A Day out with our Group
Fascinating Fungus Foray
After several days of very wet conditions, we were fortunate to have chosen a morning of brilliant sunshine for our annual Foray in Furze Hill Playing Field Mistley, on October 20th. The area consists of three pitches which produced the first finds of two species of waxcaps, the pointed conica, which changes to black when touched and also patches of the lovely bright yellow ceracea.
The rest of the field is covered with self sown oak trees, plus specimen trees, three to four hundred years old. Overriding all these at eight hundred years old is Old Knobbly which even has its own website.
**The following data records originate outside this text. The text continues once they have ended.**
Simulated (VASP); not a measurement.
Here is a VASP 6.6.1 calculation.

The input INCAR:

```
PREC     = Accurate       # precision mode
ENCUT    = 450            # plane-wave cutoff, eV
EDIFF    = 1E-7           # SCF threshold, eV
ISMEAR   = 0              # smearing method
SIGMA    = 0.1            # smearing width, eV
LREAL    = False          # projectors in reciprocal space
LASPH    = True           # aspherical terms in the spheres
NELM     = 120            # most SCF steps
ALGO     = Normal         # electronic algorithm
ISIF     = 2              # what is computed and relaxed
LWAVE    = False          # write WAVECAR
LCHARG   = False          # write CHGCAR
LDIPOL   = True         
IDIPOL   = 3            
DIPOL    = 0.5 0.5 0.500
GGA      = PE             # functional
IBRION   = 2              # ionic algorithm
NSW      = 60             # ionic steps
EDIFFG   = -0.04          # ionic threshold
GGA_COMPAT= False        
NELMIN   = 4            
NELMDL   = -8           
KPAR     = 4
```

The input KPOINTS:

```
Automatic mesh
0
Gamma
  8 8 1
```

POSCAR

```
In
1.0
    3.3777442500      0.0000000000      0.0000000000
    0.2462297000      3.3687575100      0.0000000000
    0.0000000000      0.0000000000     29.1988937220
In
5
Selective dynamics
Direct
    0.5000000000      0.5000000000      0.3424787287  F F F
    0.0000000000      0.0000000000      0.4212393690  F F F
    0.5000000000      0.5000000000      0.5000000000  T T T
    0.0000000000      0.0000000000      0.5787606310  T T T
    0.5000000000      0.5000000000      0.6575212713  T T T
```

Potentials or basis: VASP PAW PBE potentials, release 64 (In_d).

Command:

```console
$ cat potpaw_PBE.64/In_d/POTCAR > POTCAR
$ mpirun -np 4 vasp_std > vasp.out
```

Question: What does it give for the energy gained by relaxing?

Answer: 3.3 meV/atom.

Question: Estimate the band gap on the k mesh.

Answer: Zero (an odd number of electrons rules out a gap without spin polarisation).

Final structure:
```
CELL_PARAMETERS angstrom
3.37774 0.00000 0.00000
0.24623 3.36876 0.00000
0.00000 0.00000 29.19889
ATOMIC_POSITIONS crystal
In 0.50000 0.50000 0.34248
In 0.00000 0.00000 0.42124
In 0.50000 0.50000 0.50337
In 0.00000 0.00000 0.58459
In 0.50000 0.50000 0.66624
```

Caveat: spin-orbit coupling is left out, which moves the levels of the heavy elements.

The two commonest species were honey fungus on the dead tree stumps and also boot lace fungus, feared by gardeners, as it is quite destructive to many garden specimens. Amongst the leaf litter were large numbers of clitocybe nebularis (the cloudy agaric), fulfilling its purpose of breaking down organic matter to nutrients and recycling. This species is edible but sadly has no taste.
Several bracket fungi were found on the oaks including the beef steak fungus, which looks like meat but tastes strongly of tannin to my liking. We also found several very hard ganoderma species and the inonotus bracket which glances silver in the sun.
A few deep purple blewits were found amongst the leaves; a good edible species, but not enough to share amongst us. Another pretty purple species, the amethyst deceiver and its close relation, the deceiver, were also seen.
Several species of bonnet caps added to the basket. Gallopus which produces a white liquid when damaged and M. crocata which turns orange, were also spotted.
A rather decrepit white species soon showed its true colour, by producing the foul smell of the stinkhorn. Fortunately, the egg stage, looking and feeling like a snake’s egg was found and by dissection, we were able to show the remarkable growth structure of this fungus.
Other finds included the poisonous sulphur tuft together with several bright types of brightly coloured russula or brittle gills as they are now known. A strange jelly like fungus, growing on dead wood was discovered to be neobulgaria pura.
This added up to a very respectable haul of thirty four species (list available). Just to complete the day, our leader who was riding a scooter, ran out of power and had to be pushed for the last stretch back to the car park.